Finger Snap

I am a 16 year old girl.  I sit in my room, doors closed, watching the dust slowly dance through the sunbeam coming in my window.  I sit in my room because my parents are in the living room.  I don’t want them to see me.  To have to interact.  Interaction never turns out well.

I am pliable in body, mind and soul.  Open to what is to come.  That endless field of seconds spread out before me.  Though wounded, I am determined to survive.  Though damaged, I have hope.

And I think I have gotten through the worst of it.  The worst of the abuse.  The sexual part – the incest part – ended sometime during my 14th year.  Now, my eyes are on graduation…freedom.  I will fly from the “nest” the minute my high school diploma is in my hand.  That is all that has kept me tethered to this place of nightmares, pain and destruction.  Another year and I will be gone.  After so many years, one more seems both endless and as if it is nothing.  Merely the time it takes to blink my eyes.  An eternity rolled into a nanosecond.

Like life.  Endless.  Yet gone in a flash.  A lifetime spent in the time it takes to snap my fingers.

I remember that room so well.  My bedroom.  I can touch it.  Feel it.  As if I only just left a moment ago.  But I haven’t lived there for decades.  That place where I listened to albums and cried to the words of songs.  Where I hugged my pillow at night and cowered beneath the covers, even in the sweltering heat.  Where I trembled in fear and with dread in the darkness, waiting for footsteps that paused briefly outside my door before quietly finding their way to my bed.  I remember closing my door against the agony and chaos.  But there were no locks on my bedroom door.   No places to hide.  No safety.  No way to keep the monster out.

I stepped from that moment, that long ago moment in time, into today.  From 16 to oh-my-god-how-did-I-get-to-be-this-old!  In the snap of my fingers.  Just.  Like.  That.  Little memory of the worm hole through which I traveled to get from then to now.  I blinked.  And when my eyes opened, my face was wrinkled and my heart was weary beyond repair.  The hourglass that was nearly full only a second before was almost empty of sand.

This hourglass can’t be turned over.  No second chances.  No do-over.  What is done is done.  When the final grain has fallen through the narrow neck, there is no way to go backward.  No option to turn back the hands of time.

It was only yesterday.  That moment I so clearly recall when I was 16.  Watching the dust floating through the air.  Watching the sand trickle through the hourglass.  Snap.  But it was endless years ago.

To be fair, I have brief flashes of memories created between then and now.  So many rainy days.  Too many lonely and dark nights.  Struggling to breathe some life into my soul.  To restart my heart.  Working so hard to justify my right to be alive.  To take up space. To have a good experience or two or three.

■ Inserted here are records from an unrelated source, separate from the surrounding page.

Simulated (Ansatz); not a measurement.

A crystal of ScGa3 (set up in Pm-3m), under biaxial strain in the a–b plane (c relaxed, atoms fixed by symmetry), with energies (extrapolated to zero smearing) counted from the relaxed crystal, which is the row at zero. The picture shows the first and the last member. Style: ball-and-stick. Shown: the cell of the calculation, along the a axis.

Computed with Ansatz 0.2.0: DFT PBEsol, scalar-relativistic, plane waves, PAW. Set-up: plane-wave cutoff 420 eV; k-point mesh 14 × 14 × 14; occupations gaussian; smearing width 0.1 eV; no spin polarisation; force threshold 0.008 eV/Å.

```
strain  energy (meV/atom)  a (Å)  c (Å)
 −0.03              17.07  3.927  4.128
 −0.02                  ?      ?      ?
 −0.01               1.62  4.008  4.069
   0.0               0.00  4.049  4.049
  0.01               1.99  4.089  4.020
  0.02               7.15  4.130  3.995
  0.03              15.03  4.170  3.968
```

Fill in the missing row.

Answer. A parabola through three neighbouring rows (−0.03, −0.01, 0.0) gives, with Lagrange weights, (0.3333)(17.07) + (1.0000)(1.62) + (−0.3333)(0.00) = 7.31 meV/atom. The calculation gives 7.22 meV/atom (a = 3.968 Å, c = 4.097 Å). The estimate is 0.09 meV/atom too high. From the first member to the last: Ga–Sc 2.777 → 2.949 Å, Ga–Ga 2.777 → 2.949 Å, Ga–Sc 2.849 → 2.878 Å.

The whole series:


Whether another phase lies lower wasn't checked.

But the memories are not worth the effort it takes to recall them.  There are no gold nuggets among the stones.  Nothing worth holding on to.  Nothing wonderful or notable.  And so, I’ve tossed them all back into the murky water of the past.  Left them there.  They – those years, those memories – are nothing but a blur.  A pain-filled explosion quickly done, that flashes momentarily, leaving an imprint on my retinas, fading to nothingness.

Finished before I ever got started.

A lifetime.  Gone in the time it took to snap my fingers.